79 & 66 Rue Du Temple, 75003, Paris, France
Open: Tue-Sat 11am-7pm
Artist: Joanna Piotrowska
“I always focus on staging and gestures, working with the body, arranging certain situations between people, or between people and their surroundings. It is a performative activity, which is why I often say that my photographs are documentations of little performances.” –Joanna Piotrowska 2020
Marian Goodman Gallery in Paris presents a solo exhibition by Joanna Piotrowska in the space at 66 rue du Temple. The artist presents an original installation of black-and-white silver prints, collages and photograms. With a scenography specially designed for the exhibition, she conjures up a strange, dreamlike atmosphere that echoes her childhood memories and our collective unconscious, creating a kind of intimate setting where fragments of bodies and objects, and people of the past and present, interact.

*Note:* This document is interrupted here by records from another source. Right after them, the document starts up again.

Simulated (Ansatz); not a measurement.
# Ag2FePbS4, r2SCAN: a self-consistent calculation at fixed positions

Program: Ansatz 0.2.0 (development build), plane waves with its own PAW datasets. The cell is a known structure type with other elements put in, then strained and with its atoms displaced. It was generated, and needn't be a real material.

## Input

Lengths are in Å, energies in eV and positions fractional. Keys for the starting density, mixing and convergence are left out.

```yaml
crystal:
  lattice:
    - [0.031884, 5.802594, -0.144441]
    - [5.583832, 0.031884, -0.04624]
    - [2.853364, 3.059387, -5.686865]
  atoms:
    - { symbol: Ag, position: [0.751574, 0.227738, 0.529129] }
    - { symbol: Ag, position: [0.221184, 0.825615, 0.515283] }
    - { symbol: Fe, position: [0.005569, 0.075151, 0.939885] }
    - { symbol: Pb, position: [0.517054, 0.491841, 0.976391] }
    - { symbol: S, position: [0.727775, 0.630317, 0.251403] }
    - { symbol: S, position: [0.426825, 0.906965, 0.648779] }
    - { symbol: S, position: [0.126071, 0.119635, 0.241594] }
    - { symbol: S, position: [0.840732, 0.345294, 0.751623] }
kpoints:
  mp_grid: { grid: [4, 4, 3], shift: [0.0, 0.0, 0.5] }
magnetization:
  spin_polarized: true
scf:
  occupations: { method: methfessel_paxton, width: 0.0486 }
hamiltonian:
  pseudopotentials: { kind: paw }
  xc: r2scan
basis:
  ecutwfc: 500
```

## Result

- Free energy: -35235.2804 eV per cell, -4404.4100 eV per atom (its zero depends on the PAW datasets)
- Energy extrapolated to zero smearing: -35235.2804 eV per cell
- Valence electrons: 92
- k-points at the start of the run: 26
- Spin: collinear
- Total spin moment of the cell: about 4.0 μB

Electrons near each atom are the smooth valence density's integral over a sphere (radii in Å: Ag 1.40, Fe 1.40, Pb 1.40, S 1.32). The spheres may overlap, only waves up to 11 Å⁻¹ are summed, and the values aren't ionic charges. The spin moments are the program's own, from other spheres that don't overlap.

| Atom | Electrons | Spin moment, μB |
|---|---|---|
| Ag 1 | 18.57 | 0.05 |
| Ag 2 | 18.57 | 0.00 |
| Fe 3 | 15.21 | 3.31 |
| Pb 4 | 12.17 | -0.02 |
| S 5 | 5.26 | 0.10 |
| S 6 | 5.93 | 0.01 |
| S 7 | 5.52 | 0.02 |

Staged using a large curtain and a pink carpet that uniquely combine theatrical and domestic stylings, the exhibition includes works in a variety of framings, compositions and formats which weave subtle links with each other. The first work is emblematic of Joanna Piotrowska's practice of artificial situations and elusive images: a woman, in an obscured profile, leans over and caresses a partially faceless woman lying on the floor, holding her hand as she does so. The two figures, collaged against a background of wood veneer typical of the 1980s furnishings in Poland, where the artist grew up, form a timeless tableau.
In Piotrowska's world, objects also evoke a mysterious presence that resonates with the past, such as a photograph of a small crystal tray on the first wall, or a diptych of bronze horses hanging from a large velvet curtain in the center of the space. These ordinary items have been deliberately placed into uninhabited apartments the artist discoveredonline, as a personal touch, in the hope of arousing the intrigue of a potential buyer. Piotrowska's interest in objects in general, especially with those that are part of the domestic space, stems from the idea that they act as catalysts, and like bodies, can evoke both a personal and collective memory.
On the third wall of the exhibition, the prints convey a fragmentary, surreal presence, where the combined imagery functions like a dream or a memory, uniting all the elements to become one. Among the fragments is a close-up of the artist's mother's face, taken by her father in the 1980s before she was born. The cropped portrait, combined with a photogram of her own profile created with an enlarger implies an atypical intimacy between the two women, while also symbolizing the union of two gazes, that of father and daughter. This collage, in which past and present, and mother and daughter, seem to merge, echoes another print hung on the same wall, in which the mouths of a mother and a daughter are so close they seem to be touching, the unusual positioning being the result, once again, of staging by Piotrowska.
Piotrowska, born in 1985 in Warsaw, Poland, lives and works in London. A graduate of the Royal College of Art in London, she is currently presenting her first solo exhibition at an institution in the United States, unseeing eyes, restless bodies at the Institute of Contemporary Art in Philadelphia until 1st December 2024. She was awarded the Lewis Baltz Research Fund Award in 2018 and recently received the Camera Austria Award for Contemporary Photography from the City of Graz, Austria (2023) and the Ellen Auerbach Fellowship for Photography from the Akademie der Künste, Berlin (2023).
Other recent exhibitions of Piotrowska's work include Entre Nous at LE BAL, Paris in 2023, Stable Vice at Kunsthalle Basel (2019) and All Our False Devices at Tate Britain (2019). She has participated in the 59th Venice Biennale (2022), the 16th Lyon Biennale d'art contemporain (2022) and the 10th Berlin Biennale d'art contemporain (2018). Her work has also been featured in numerous group shows such as at FRAC Île-de-France (2023), Tate Britain (2021) and MoMA New York (2018). Piotrowska's work can be found in the collections of MoMA New York, Centre Pompidou Paris, Tate London, Art Institute Chicago, Kolumba Museum Cologne, Brandhorst Museum Munich and the Arts Council Collection UK, among others.